Re: [Lmod-users] Question about startup module behavior
A Lua based environment module system that reads TCL modulefiles.
Brought to you by:
rtmclay
|
From: Shahzeb S. <sha...@lb...> - 2021-09-10 21:16:28
|
The `/etc/profile.d/zz-cray-pe.sh` script is written in this bizarre way which I personally don’t like. They define a list of modules in their init_module_list which is the startup modules loaded. I would have preferred Cray just provide a single modulefile that provides the startup but instead they tie Lmod configuration to external script to define list of modules
siddiq90@login01> cat /etc/profile.d/zz-cray-pe.sh
#! /bin/sh
###############################################################################
#
# /etc/bash.bashrc.local
# /etc/profile.d/zz-cray-pe.sh (RHEL systems)
#
# Initializes the Cray PE environment. To customize what modules are
# loaded by default, modify /etc/cray-pe.d/cray-pe-configuration.sh.
#
# Copyright 2021 Hewlett Packard Enterprise Development LP
#
###############################################################################
# Shasta PE images exist on UAI, UAN, NCN, and Compute nodes.

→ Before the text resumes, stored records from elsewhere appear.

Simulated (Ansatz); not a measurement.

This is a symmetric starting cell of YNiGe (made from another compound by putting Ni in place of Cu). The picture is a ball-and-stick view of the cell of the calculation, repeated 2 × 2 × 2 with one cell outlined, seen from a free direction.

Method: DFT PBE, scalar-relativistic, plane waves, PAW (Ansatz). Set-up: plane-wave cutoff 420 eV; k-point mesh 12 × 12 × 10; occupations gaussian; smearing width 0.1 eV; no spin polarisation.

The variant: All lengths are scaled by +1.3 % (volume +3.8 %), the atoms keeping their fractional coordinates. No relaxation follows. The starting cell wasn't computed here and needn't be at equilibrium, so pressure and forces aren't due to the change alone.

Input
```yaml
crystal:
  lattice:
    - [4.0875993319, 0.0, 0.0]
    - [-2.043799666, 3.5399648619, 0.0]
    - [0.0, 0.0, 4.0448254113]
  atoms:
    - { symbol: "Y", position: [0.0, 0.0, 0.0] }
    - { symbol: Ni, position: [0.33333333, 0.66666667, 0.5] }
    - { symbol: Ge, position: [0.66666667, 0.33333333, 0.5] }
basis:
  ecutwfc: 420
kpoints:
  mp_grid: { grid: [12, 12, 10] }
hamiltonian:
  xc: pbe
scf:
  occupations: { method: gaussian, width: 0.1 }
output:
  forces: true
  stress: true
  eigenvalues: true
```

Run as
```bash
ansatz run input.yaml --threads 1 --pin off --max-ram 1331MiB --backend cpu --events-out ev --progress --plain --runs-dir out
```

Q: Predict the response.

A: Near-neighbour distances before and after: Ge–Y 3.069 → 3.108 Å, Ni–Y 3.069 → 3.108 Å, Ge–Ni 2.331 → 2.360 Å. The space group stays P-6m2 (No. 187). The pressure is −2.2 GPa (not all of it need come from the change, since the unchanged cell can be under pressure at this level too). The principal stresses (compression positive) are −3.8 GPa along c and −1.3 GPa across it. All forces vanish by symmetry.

# NCNs don't use the Cray Programming Environment.
if [[ -z $(echo $HOSTNAME | grep ncn) ]] ; then
# Source configuration file
. /etc/cray-pe.d/cray-pe-configuration.sh
if [ ! -z "$BASH" ] ; then
my_shell=${BASH##*/}
elif [ ! -z "$ZSH_NAME" ] ; then
my_shell=$ZSH_NAME
else
my_shell=$(/usr/bin/ps -p $$ -ocomm=)
fi
if [[ $module_prog = "environment modules" ]]; then
mod_paths="/opt/cray/pe/craype-targets/default/modulefiles $mpaths"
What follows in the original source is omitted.